Benchmarking Neural Prophet. Part I — Neural Prophet vs Facebook Prophet.
In 2020–2021 have written many LinkedIn posts explaining 𝘁𝗵𝗮𝘁 𝗳𝗮𝗰𝗲𝗯𝗼𝗼𝗸 𝗽𝗿𝗼𝗽𝗵𝗲𝘁 𝗶𝘀 𝗮 𝗻𝗼𝗻-𝗽𝗲𝗿𝗳𝗼𝗿𝗺𝗶𝗻𝗴 𝗳𝗼𝗿𝗲𝗰𝗮𝘀𝘁𝗶𝗻𝗴 𝗮𝗹𝗴𝗼𝗿𝗶𝘁𝗵𝗺 𝘁𝗵𝗮𝘁 𝗻𝗼𝘁 𝗼𝗻𝗹𝘆 𝗱𝗼𝗲𝘀 𝗻𝗼𝘁 𝘄𝗼𝗿𝗸 𝗮𝗰𝗿𝗼𝘀𝘀 𝗮𝗻𝘆 𝗿𝗲𝗮𝘀𝗼𝗻𝗮𝗯𝗹𝗲 𝘀𝗲𝘁 𝗼𝗳 𝘁𝗶𝗺𝗲𝘀𝗲𝗿𝗶𝗲𝘀 𝗱𝗮𝘁𝗮𝘀𝗲𝘁𝘀, but also 🆄🅽🅳🅴🆁🅿🅴🆁🅵🅾🆁🅼🆂 🅼🅾🆂🆃 🅾🅵 🅾🆃🅷🅴🆁 🅵🅾🆁🅴🅲🅰🆂🆃🅸🅽🅶 🅰🅻🅶🅾🆁🅸🆃🅷🅼🆂.
2022 update: Meta has discontinued all claims made by the original Facebook Prophet development team, including grotesque claims such as 'anyone can achieve forecasting performance on par with human experts by using Facebook Prophet.'
As I have mentioned in my interview with Analytics India magazine (see Facebook Prophet falls out of favour), Facebook Prophet's credibility and popularity have taken a severe hit. I have previously pointed out that recent papers on time series have not used Facebook Prophet as baselines as it does not perform well across any general forecasting task.
More importantly, as explained in several posts, such issues can not be rectified as facebook prophet contains pathological flaws inherent in the Facebook prophet's design itself.
With the recent launch of 'NeuralProphet' trumpeted by the new dev team with great fanfare, "We introduce NeuralProphet, 𝙖 𝙨𝙪𝙘𝙘𝙚𝙨𝙨𝙤𝙧 𝙩𝙤 𝙁𝙖𝙘𝙚𝙗𝙤𝙤𝙠 𝙋𝙧𝙤𝙥𝙝𝙚𝙩, 𝙬𝙝𝙞𝙘𝙝 𝙨𝙚𝙩 𝙖𝙣 𝙞𝙣𝙙𝙪𝙨𝙩𝙧𝙮 𝙨𝙩𝙖𝙣𝙙𝙖𝙧𝙙 𝙛𝙤𝙧 𝙚𝙭𝙥𝙡𝙖𝙞𝙣𝙖𝙗𝙡𝙚, 𝙨𝙘𝙖𝙡𝙖𝙗𝙡𝙚, 𝙖𝙣𝙙 𝙪𝙨𝙚𝙧-𝙛𝙧𝙞𝙚𝙣𝙙𝙡𝙮 𝙛𝙤𝙧𝙚𝙘𝙖𝙨𝙩𝙞𝙣𝙜 𝙛𝙧𝙖𝙢𝙚𝙬𝙤𝙧𝙠𝙨".
I did not realise that Facebook prophet set any standards other than generally terrible forecasting performance, but let's not spoil the show.
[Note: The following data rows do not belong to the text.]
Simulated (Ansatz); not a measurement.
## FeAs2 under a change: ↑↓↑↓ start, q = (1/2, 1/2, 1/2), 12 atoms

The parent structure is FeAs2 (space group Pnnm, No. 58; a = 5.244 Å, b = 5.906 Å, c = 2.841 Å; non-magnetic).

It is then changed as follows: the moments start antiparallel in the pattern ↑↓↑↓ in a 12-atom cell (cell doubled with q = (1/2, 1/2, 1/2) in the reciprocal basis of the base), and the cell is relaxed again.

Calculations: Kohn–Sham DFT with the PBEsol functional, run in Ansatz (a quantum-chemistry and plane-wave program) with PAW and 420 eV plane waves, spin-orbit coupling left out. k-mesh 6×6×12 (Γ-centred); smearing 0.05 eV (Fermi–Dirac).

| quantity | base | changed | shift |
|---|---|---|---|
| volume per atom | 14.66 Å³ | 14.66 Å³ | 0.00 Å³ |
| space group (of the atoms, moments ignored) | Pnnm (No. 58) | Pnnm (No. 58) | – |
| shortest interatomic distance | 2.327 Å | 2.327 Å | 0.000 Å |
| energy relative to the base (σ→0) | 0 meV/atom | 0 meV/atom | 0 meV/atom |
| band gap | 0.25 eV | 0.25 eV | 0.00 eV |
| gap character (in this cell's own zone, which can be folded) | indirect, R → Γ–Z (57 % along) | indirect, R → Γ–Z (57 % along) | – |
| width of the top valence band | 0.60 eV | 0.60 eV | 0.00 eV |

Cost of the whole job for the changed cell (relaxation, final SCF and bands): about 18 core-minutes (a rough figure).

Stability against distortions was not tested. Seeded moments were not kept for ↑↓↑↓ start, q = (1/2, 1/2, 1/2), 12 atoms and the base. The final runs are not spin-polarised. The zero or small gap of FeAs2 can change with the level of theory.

The launch of 'NeuralProphet' had caused a strange sense of Deja Vu reminiscent of when original facebook prophet devs claimed that 'anyone can obtain excellent performance on par with human experts by using Facebook prophet' whilst the paper about Facebook prophet didn't even benchmark Facebook prophet properly on any datasets beyond internal Facebook dataset or indeed against any other datasets or algorithms.
Fast forward 2+ years, many scientific papers, articles and social media posts have demonstrated that Facebook prophet does not work in general compared to other time-series forecasting algorithms. It does not generalise to diverse datasets and does not even work well on datasets it was expressly designed for— the data with trend and seasonality.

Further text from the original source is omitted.